Gold and silver futures have climbed as data showing strong demand from top consumer China spurred investors who had bet on lower prices to close out those bets.
The most actively traded contract, for December delivery, rose $US22 ($A23.87), or 1.7%, to settle at $US1,334.20 a troy ounce on the Comex division of the New York Mercantile Exchange, a three-week high.
Gold stocks rallied across the board yesterday during the yellow metal's ascent, with Newcrest (NCM) up 7.9% despite its record full-year loss, OceanaGold (OGC) up 7.1%, Perseus Mining (PRU) up 9.4% and St Barbara (SBM) up 7.5%.
The China Gold Association yesterday said the country consumed 706.36 metric tons of gold during the first half of the year, up 54% from a year earlier. Some gold-market observers expect China to be the top gold consumer this year, unseating India.
China was among the countries that saw a surge in gold buying following the steep drop in prices this year, beginning with a record-setting two-day plunge in mid-April.
Sentiment was also lifted by a rise in the amount of gold held by the world's largest gold-backed exchange-traded fund, analysts and traders said. Holdings of the metal in the SPDR Gold Trust increased by 1.8 metric tons on Friday, the first increase in two months, according to data on the fund's website.
Funds such as SPDR buy and store gold on behalf of investors, and have become an increasingly important source of gold demand in recent years.

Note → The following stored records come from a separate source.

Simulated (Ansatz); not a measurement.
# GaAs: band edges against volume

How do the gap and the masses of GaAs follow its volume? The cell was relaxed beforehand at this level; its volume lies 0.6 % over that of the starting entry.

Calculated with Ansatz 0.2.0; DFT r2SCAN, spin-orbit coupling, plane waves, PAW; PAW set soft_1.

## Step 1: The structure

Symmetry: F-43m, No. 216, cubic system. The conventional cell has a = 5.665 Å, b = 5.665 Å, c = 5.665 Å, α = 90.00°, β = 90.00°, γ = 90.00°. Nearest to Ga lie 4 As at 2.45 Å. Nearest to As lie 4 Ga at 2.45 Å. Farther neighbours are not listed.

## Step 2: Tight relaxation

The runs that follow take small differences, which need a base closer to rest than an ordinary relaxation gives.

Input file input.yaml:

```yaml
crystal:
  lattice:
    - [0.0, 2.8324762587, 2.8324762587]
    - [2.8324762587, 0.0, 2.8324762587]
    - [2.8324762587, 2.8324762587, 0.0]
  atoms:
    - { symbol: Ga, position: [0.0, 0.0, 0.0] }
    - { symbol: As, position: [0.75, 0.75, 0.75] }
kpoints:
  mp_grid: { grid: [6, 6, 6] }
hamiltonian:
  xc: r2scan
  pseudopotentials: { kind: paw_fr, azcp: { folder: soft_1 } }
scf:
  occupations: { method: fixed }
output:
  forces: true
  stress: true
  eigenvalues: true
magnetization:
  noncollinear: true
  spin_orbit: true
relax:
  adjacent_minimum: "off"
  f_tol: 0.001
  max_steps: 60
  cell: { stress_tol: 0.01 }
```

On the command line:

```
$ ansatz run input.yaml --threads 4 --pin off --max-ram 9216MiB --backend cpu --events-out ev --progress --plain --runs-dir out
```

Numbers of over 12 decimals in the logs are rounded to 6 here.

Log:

However, accounting for Friday's rise, the fund has shed 16.2 tons in August. Gold prices have been pressured for much of this year as investors cashed out of gold ETFs, resulting in large sales in the funds' holdings of gold bars (see Tim Treadgold's Losing its Lustre).
Silver for September delivery surged 4.6% to $US21.340 a troy ounce, a seven-week high.
Analysts with Deutsche Bank on Monday said silver "could start to outperform gold" given recent data showing improving global industrial activity. Silver is widely used in electronics and a range of industrial applications, making prices sensitive to shifts in growth expectations.